2. The Vice-President consisting of the Membership Coordinator shall perform the duties of the President in his or her absence and inability to act and shall be responsible for the agenda, obtaining a meeting place and assisting the President in carrying out his or her duties. The Membership Coordinator shall contact all newcomers and reach out to prospective newcomers and other established neighbors in Weston, acquaint them with the Club activities, and maintain an updated contact list of all newcomers and members of the Club at all times, which such list shall note the paid status of each such member. He or she shall be proficient with excel spreadsheets and with electronic mail functions and the internet, generally. He or she shall also serve the function of an advertising chair, responsible for marketing the Club in and around town through flyers, signs and other physical advertising mediums. The Membership Coordinator shall (i) organize the traditional Welcome Party held in the fall season, (ii) host new member’s events for the prospective members, (iii) welcome the guests and members at dinners and other functions, (iv) contact prospective members and co-ordinate with local groups in town in an effort to expand membership, and (v) distribute the Newsletter prepared by the Publicity Chair. . The Membership Coordinator shall frequently check with Town Hall for a list of new residents and reach out to such persons regarding the Club and liaise with other local groups. He or she shall also maintain and distribute the membership list to all activity chairpersons, accept new members and inform members of any upcoming dues payments and remove any members as required.

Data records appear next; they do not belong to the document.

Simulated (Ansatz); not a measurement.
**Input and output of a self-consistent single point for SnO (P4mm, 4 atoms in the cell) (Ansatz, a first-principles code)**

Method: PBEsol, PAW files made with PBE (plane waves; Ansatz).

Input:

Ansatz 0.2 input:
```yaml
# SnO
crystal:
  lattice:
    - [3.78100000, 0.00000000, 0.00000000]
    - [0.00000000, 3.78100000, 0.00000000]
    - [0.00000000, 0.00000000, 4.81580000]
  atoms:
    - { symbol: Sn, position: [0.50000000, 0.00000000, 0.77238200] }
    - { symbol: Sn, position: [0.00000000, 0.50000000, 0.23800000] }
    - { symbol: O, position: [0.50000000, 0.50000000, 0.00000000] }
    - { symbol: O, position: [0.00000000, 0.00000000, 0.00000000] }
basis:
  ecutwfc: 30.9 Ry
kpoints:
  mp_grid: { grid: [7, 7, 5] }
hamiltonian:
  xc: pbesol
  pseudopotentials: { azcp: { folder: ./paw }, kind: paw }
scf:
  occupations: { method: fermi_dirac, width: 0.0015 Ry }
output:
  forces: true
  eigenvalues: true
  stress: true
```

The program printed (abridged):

3. The Vice President consisting of the Publicity Chair shall be responsible for preparing the newsletter, maintaining the Club’s website and coordinating sales of advertising space in each of those. The Publicity Chair shall also serve the function of social media and advertising chair, maintain the Club’s Facebook and other social media pages and managing the Club’s advertising and marketing through all digital media formats. The Publicity Chair shall be technically proficient in all aspects of the in the internet and social media, including but not limited to the operation of applicable software and website modification functions.
4. The Vice Presidents consisting of the Social Chairs shall be responsible for organizing diverse social activities and coordinating events to accommodate the interests of the members in accordance with the “Social Chair Guidelines” established by the Board from time to time.
5. The Secretary shall record the minutes of the meetings of the Board of Directors. The Secretary shall count votes when voting is done, record minutes of any meeting when a vote is taken. Further, the Secretary shall be responsible for maintaining Club records to include names and addresses of the Board and a current copy of By-Laws and Club policies. Further, the Secretary shall, together with the President, be the liaison between the activity chairpersons and the Board by overseeing existing activities and initiating new activities where interest is expressed. The Secretary and President shall recruit chairpersons and meet with chairpersons at least once yearly to address any issues or concerns.
6. The Treasurer shall keep a record of all monies received and disbursed and all necessary monies for each meeting and pay all authorized bills. The Treasurer shall present a financial status of the Club at the monthly Board meetings, and shall provide the President and the Secretary with a copy. The financial records shall be open for inspection or review at any time the Board deems necessary.
7. Vacancies in elected officials’ positions shall be filled for the remainder of the term by appointment of the Board. 8. All Officers shall prepare a budget for the upcoming year with respect to the costs specific to their role in the Club, which shall be presented at the first transitional meeting of the Board, held in the month of July. The Treasurer shall then create a single budget for such year, incorporating the budgets proposed by the Officers (the “Budget”). The Board shall hold a vote to adopt the proposed Budget, and may make any and all revisions as the Board deems necessary. The Board may amend the Budget from time to time as necessary during the membership year. However, the final Budget as approved by the Board shall be adhered to by each Officer. Any spending overages shall be the responsibility of such Officer, unless approved by a majority of the Board members.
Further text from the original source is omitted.